Friday, May 7, 2010

Tentative Title: My speech to you

The speaker crutches gimpily up the 4 flights of stairs at the Waverly Restaurant, leading the audience to a roof above Greenwich Village. She waits at the door for a kind sir to open the latch at the top and escort her onto the tar. It is a sunny Sunday afternoon in the springtime and there is a light breeze to cool the speaker off before she goes on stage. She leads the audience to the opposite side of the roof overlooking The Avenue of Americas and instructs them to stand 10 feet away from her podium, the "Timbuktuian beam." She mounts the beam with the help of her Christmas colored crutches covered in sarongs from Hawaii and Brazil and let's them fall aside standing only on her left leg. She holds the following script in front of her face and begins her speech, balancing with the strength of Roman columns. 
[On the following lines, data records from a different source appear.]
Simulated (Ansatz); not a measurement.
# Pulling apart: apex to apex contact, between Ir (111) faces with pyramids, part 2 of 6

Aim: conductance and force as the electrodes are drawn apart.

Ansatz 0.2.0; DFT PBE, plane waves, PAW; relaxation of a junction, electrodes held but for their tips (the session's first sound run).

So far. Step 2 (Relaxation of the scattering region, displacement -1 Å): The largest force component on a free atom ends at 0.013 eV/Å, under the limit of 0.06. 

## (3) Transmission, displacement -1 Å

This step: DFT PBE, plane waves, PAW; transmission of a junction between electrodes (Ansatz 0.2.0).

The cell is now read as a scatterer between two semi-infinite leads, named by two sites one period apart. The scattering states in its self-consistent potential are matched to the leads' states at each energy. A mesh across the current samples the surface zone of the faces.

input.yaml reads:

Welcome to the top of the Waverly Restaurant on this beautiful spring day, kind sir! I must let it be known: you are not alone. Beyond the walls of this rooftop, millions of New York folk are wandering the streets listening to my speech. It is a confession, or perhaps a profession. But most importantly, I am making this speech to you, and to all of New York, to announce the dearest and deepest feelings in my tender loving heart. When such grand things are spoken aloud it is often accompanied by feelings of fear and anxiety, but this is not nearly the case today. Always, when I stand in front of hundreds, thousands, or millions of people as I do today on this roof, I find myself shaken up-- my smile nervous and my hands shaky-- but I must make it clear that in front of you I feel fearless and on top of the world. Therefore, when you see me today standing on this Timbuktuian beam, see me as if I stand on top of the world; and as you watch me balance on one foot and read aloud to you this profession, know that I stand with a strength and fearlessness that you have given to me... and I carry these qualities with me into the harsh world knowing that the gifts that you give to me are priceless and eternal, and I will forever be grateful for them.

I must move on to the heart of the matter, the reason for this speech today. I was thinking about where I should deliver this speech to you-- for laying down upon my loft bed would be inadequate, and the echoes of your room would only allow Dylan to hear my profession and perhaps the West 160th street hoodlums and even still they would be too small an audience-- and I thought no further than of this roof: The place we saw our first full moon, or as far as I can say my first full moon, for the world began that night, I believe. With your arms wrapped around me looking at the city illuminated by la bella luna, our rose whimpered and sacrificed herself for us and our love.

I want to say something profound, something deep. I look into your eyes and I feel something that I cannot describe or put words to. I feel your touch and I continuously think, "I love this man, I love this man" and all I can think to say is that I love you in these moments. Many of these moments go by, where I want to put into words what you do to me, how I feel for you, why you mean so much to me. And these moments pass, and I stay quiet sometimes, looking into your eyes. It is love; love that has never meant so much to me, a love that I have never known before you.